Scottish Christmas and New Year Traditions explained

Did you know?

Most people will be surprised to know that up until fairly recently, Christmas was not widely celebrated in Scotland – Hogmanay (New Year) has always been the main holiday celebrated around the country.

Surprisingly, Christmas was actually banned in Scotland for nearly 400 years! Why? After the Reformation Christmas celebrations were thought to be too lavish for the strict puritans and in 1640 so-called Yule celebrations were made illegal! In fact, Christmas Day did not become an official holiday in Scotland until 1958, followed by Boxing Day in 1976…

Today people in Scotland enjoy all the “trimmings” of the festive season with Christmas trees, lights, presents and Santa making an appearance for the “wee ones”.

All About a Scottish Hogmanay…

As Christmas is a relatively modern celebration in Scotland, most holiday traditions relate to Hogmanay, the Scottish New Year.

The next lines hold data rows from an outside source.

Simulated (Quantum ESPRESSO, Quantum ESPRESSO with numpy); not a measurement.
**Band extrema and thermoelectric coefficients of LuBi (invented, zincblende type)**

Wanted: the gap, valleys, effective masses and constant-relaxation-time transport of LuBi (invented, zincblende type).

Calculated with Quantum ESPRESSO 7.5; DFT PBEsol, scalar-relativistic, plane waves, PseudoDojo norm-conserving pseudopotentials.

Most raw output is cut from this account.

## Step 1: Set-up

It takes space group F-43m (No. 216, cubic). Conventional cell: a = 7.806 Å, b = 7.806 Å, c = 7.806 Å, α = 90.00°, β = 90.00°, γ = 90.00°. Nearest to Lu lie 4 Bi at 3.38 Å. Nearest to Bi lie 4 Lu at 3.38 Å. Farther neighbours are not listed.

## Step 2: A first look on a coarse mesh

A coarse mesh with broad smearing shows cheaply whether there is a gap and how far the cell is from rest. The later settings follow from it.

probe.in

“First footing” means welcoming your first visitor to your house after the “bells” – a dark haired visitor who carries a gift is thought to bring luck, a fair haired visitor bad luck! The traditional gift is a lump of coal to bring prosperity to the household in the New Year, but these days it’s more likely to be home-made food or a bottle of Single Malt…

Scottish Hogmanay celebrations are legendary with the most famous party taking place in Edinburgh’s Princes Street Gardens. Inverness has its own Hogmanay celebration, the Red Hot Highland Fling. This is a free event for locals and visitors alike featuring local bands and fireworks to see in the New Year.

Lets not forget about Auld Lang Syne

After midnight it is traditional to link hands with your fellow revellers and sing Auld Lang Syne, written by Robert Burns and set to the melody of a traditional folk song. The tradition of singing Auld Lang Syne quickly spread around the UK and around the world with Scottish emigrants and is now sung at New Year parties around the globe.

Hogmanay is so popular in Scotland that it’s one of just a few countries in the world where 2nd January is also a public holiday – to give the celebrating Scots and extra day to recover before facing their New Year’s resolutions!